Showing posts with label deja vu. Show all posts
Showing posts with label deja vu. Show all posts

Friday, 20 November 2009

Jinonice

The name of the station reminds me of jitrnice, which I'm quite partial, providing it's prepared well and there's more offal than bread. This is not the only station which reminds me of food. The marbled columns of Můstek reminds me of the marbled appearance of tlačenka. As I once said, food always finds its way into the blog, though I'm not hungry now.

The area around Jinonice is covered in leafless trees, low bushes with gaudy berries and billboard towers. It's urban but totally removed from Prague. I feel as though I've strayed into some dead end around some tightly curled bend. Not that this is at the end of train line. It just doesn't feel part of the city. Háje or Černý most seem to be more apart of Prague though they lie on the outskirts.

Perhaps it's all the traffic which seems unnatural to me. Maybe, it's the building material merchants. One of them is a betonárna. "Beton" is the Czech for concrete and "árna" is added when place is associated with the product. So, a betonárna is a concrete plant, just as a cukrárna is a sweetshop (cukr is the Czech for sugar) and čekárna a waiting room (čekat is the Czech for wait).

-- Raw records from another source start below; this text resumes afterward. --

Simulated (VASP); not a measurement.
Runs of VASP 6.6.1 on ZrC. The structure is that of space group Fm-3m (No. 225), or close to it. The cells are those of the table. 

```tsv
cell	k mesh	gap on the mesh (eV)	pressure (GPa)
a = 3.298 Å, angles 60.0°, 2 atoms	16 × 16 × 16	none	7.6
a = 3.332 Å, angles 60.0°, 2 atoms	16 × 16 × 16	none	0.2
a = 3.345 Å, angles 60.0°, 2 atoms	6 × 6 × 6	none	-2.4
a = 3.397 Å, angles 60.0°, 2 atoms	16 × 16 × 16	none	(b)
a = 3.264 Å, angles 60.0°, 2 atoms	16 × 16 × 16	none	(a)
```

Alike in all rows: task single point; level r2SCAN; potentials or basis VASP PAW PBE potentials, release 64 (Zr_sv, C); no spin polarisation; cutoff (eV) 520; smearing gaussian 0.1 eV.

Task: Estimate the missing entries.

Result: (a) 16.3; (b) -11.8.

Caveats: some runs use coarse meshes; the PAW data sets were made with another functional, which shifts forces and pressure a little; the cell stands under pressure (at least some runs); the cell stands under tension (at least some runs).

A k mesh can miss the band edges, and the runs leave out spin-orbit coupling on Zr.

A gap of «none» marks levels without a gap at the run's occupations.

As I approach the betonárna I catch a leaf. I suppose anyone my age from the Northern Hemisphere would find this embarrassing yet autumn and its colours remain an annual delight. Catching falling leaves is something I've only recently mastered.

Richard Lopez said in his blog I write like a tourist. At first I was a little dismayed at the comparison. I always hoped a tourist was what I wasn't. I've learnt the language, the culture, the history, keep abreast of current events here. But I suppose in some ways, these small ways, he's right. I am a tourist in that I'll never fully be of this place while this place continues to delight, amuse, confound and frustrate.

At the moment though, there is a feeling of deja vu. I'm sure I've never been here, so it can't be presque vu. Funnily, proof is all that distinguishes a sense of being somewhere you haven't visited from not quite remembering some place you have, except the only proof I have is memory. I guess I can ask G. when I get home.

What finally confirms that it's deja vu is the housing estate ahead. It consists of many square apartment blocks with balconies like soap dishes. I'm sure I would've ranted about something as ugly as that before. My last clue that I've not been here is that I see a bus driver lavatory. Though I doubt I would've noticed it if I hadn't read about it in Andrew's blog "Seldom Asked Questions."

Friday, 19 June 2009

Zličín

I feel I've been here before but I don't remember why. It couldn't be the shopping centre. I wouldn't come all this way, not when the identical stores are more conveniently located. It couldn't have been for the atmosphere. It's not even charmingly decrepit. People stand stiffly while trying to smoke casually. Everyone's reading everyone else. Then there's a sudden burst of moment. This time two guys hurry to the train platform. And it's back to the awkward stares.

Maybe, G. and I went on a trip somewhere. There is a bus station here. But I honestly can't recall where. I have this impression I've been here but no firm memory. It's not that it seems familiar. Quite the opposite. It seems mostly strange with a nagging sense that I've been here though until I arrived I thought I never had. Is this what they call presque vu?

This nagging feeling is irritating me the more I stand here, so I walk around the block. The first path leads to a traffic jam and the outskirts of a city ossified under billboards and consumerism. I double back and take a path heading through the long grass.

It is the type of grass we were warned away from as kids. "Dugites might be there." Any snake was a dugite. No snakes today. Only snails. Huge snails lugging their limestone like homes across the rain moistened path. Some smaller ones are dining on the unfortunate victim of a careless foot. All around is the pervading smell of an unwashed crisper.

We warned about other dangers in the grass and be so suddenly isolated, I can't help but given into those fears. "It would be my luck," I think but I reach a gate without incident and turn back.

While I approach the station I hear the distinctive rattle of a spray can. As a child I wanted my father to open up a can to show me the ball bearing inside. I asked no matter how many times he explained that the can would explode if he tried. Years later, I found an opened can in the bush. The ball bearing was still there just as I imagined. What else could it be? It was one of those distinctly disappointing moments.

The juvenile graffiti artists lower their voices and crouch behind the railing. Do they really think I care? Then I remember a game we played as kids. We would stand at the end of the drive way and wait for cars. At the last moment, we would duck for cover. The cars went on oblivious and our hearts pounded and our bodies wriggled with pleasure. Subterfuge of any kind is tantalising.

I head back to the platform disappointed I can't get more from this place. Partly, I feel ashamed, as though I'm letting the station down by not finding something more. Of course, this is a home to someone. Someone else had their first smoke or drink or god knows what here. The graffiti artists will perhaps think back to this place as one of their first hits. To me though, it's just a suburb that smells like day old salad.

And I still don't know why I came here the first time.